But if the UK phonics test is something being used in your district, or may soon be brought to your school, this page may be of interest! And perhaps start a few discussions at least...
Students need to work through the high frequency graphemes at their own pace, if they are to reach their own potential. They ideally do this through 'spaced repetition', as within SSP - that means they independently learn, practice, reinforce every day. As alarmingly uncomfortable as this may be to some teachers who see children as 'empty vessels' and that they are the ones to 'fill 'em up with knowledge', most children can do this part pretty much without teachers (Coding Poster videos and Coding Poster work daily, see videos below) if they have successfully gone through SSP Phase 1, as they now have brains wired to be ABLE to blend phonemes. Students can lead their own learning. They can't remember a grapheme? (Sound Pic?) they can go back to their Code Level video. They also become intrinsically motivated to better themselves daily.

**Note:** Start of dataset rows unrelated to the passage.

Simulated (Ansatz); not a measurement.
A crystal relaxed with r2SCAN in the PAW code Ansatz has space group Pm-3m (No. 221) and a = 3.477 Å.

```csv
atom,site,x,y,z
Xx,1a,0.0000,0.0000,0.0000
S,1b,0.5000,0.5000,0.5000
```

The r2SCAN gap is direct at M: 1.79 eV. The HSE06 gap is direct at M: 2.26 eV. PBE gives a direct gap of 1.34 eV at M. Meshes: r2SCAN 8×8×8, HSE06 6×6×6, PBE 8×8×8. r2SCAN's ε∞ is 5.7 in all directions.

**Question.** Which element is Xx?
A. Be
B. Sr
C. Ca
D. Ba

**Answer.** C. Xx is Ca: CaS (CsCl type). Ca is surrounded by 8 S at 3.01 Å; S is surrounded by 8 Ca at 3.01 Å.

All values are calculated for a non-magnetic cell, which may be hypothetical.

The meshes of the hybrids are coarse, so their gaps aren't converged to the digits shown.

Go watch an SSP Coding Poster session for yourself - all engaged, all working at just above their level and pushing themselves. Go see a class in which the Phase 2 routine has been changed, eg to run 'rotations' and much of this is actually lost. If it ain't broke don't fix it folks. The Phase 2 routine is there for a reason...'less teaching, more learning'. Let go of the control people, and stand back once you have set it up, and enjoy the view.
Note that the rate at which they learn to use graphemes increases when give daily opportunities to develop fluency, using decodable readers following the same Code Level order
(See our free info and guide decodablereaders.com.au)
Do this as inexpensively as possible, as we want them reading books they choose as early as possible, and to have more of a budget to buy 'real' books eg chapter books series.
The issue with limiting students to just the 'commonly used' options that are included in the test (and only using decodable readers) is that they do not facilitate the exploration of all spelling choices on a daily basis (eg within the Speedy Six). They will more easily blend the test graphemes, as they may have been led to believe they do only represent those phonemes/ sounds: when they see /s/ they are shown that it represent ssss but they may NOT given opportunities in the early years to recognise that it could represent zzz as in 'was' or the sound you probably think of when you see /sh/ (as in sugar) However students who are exploring the code, in order to become independent readers, DO need to know these options. Not in grade 3, but when they are learning to read. If we aim to ensure that every child can read by 6 (before the end of grade 1) does that offer a different perspective?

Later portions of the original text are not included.